The outbreak of the war in Iran has clearly rattled investors and created a few clear winners — mostly energy stocks — and losers — consumer staples, airlines, and, well, more or else everything else.

But there is one interesting outlier to that Manichaean market dynamic.

Software shares — often the same companies that the market was giving up for dead just a few weeks ago due to overexpectations of an AI-driven disruption — have been holding up remarkably well.

These companies, including Intuit, ServiceNow, Datadog, Snowflake, IBM, Workday, and Oracle, have actually had a pretty decent run since the war started with a combined US-Israeli attack on Iran last weekend.

A new note from RBC Capital’s Rishi Jaluria suggests this isn’t just a fluke. Looking at the performance of software stocks during periods of geopolitical stress and market volatility over the last 10 and 25 years, his team found that software shares appear fairly well insulated when these broader shocks hit. RBC wrote:

“The defensive nature of SaaS models and the mission-critical nature of many core software systems at the enterprise level (e.g., in the absence of mass layoffs that may create seat-based headwinds, geopolitical uncertainty and/or market volatility typically will not cause an enterprise CIO to consider ripping out their ERP, CRM, Cyber systems, etc.”

I briefly got Jaluria on the phone yesterday, and he explained a bit more about why he thinks investors might see software as a decent place to hide out from the current chaos.

“With everything in the Middle East, you have to think about not just oil and gas input prices but also supply chains,” he said. “With software, you’re not really thinking about that.”

In other words, there is no equivalent of a closure of the Strait of Hormuz that software investors have to worry about.

Others suggested that the near-term profitability of these giant software companies — aside from concerns about potential long-term disruption from AI — may look different in the face of the economic uncertainty that seems to be growing with the war, especially after a sell-off that has left them relatively attractively valued.

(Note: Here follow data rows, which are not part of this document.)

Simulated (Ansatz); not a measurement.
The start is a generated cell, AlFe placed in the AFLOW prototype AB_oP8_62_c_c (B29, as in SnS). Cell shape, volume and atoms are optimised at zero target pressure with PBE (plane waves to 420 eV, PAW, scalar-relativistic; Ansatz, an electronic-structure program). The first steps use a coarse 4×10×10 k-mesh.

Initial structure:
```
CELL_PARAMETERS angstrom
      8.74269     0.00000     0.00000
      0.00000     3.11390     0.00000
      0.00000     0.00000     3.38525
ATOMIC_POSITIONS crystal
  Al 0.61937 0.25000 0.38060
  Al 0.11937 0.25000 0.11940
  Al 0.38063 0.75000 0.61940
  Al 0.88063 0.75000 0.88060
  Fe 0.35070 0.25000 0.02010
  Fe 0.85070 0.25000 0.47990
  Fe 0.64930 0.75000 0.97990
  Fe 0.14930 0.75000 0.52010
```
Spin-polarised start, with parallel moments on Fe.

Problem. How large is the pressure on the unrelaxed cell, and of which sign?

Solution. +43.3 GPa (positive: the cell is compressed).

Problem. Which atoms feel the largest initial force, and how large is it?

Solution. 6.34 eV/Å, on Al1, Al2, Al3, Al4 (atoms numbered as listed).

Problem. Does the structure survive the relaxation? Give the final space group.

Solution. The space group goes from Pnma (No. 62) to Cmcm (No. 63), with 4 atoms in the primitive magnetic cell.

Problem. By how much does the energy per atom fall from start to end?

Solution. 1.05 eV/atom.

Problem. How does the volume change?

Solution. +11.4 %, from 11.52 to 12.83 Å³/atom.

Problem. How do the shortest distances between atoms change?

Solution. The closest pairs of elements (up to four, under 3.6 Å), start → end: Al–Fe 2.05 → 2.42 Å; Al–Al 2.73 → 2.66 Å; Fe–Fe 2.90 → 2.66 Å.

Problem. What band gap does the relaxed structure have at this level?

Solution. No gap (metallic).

Mark Moerdler, who covers software stocks for Bernstein Research, says that while the AI worries are clearly real, software companies continue to be highly productive cash cows.

“Everyone is afraid that AI is a massive disruptor, and all these articles you read talk about AI as massive disruptor or the world is ending or whatever,” he said. “You don’t see it in the fundamental numbers of the companies I cover. They are delivering GAAP profits, free cash flow, and they’re good investment ideas.”